This book is a brief handbook (in the Greek language, an "enchiridion").
Its formal title is, On the proper mode of serving God, through Faith, Hope, and Love.
Augustine speaks of this book in his Retractations, 1. if. c. 63, as follows:
"I also wrote a book on Faith, Hope, and Charity, at the request of the person to whom I addressed it, that he might have a work of mine which should never be out of his hands, such as the Greeks call an enchiridion (a handbook)."
"There I think I have carefully treated of the manner in which God is to be worshipped, which knowledge divine Scripture defines to be the true wisdom of the human species."
The Enchiridion is among the final books by Augustine. It was written after the death of Saint Jerome, which occurred on 30th September 420.
Augustine had an exchange of letters with Jerome. In the Enchroidion he alludes in chapter 87 to Jerome "of blessed memory" (sanctae memoriae Hieronymus presbyter), i.e., as deceased.

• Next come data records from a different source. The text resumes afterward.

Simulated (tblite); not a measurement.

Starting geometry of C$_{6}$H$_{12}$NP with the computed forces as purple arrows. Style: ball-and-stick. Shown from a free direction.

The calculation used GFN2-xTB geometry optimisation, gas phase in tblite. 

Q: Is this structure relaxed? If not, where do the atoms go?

Augustine usually refers to this book by the title, "On Faith, Hope and Love," because he develops his subject under these three headings (compare with 1 Corinthians 13:13).
He follows under the first heading the order of the Apostles Creed, and then refutes, without naming them, the Manichean, Apollinarian, Arian, and Pelagian heresies.
Under the second heading Augustine gives a brief exposition of the Lord's Prayer.
The third part is a discourse on Christian love.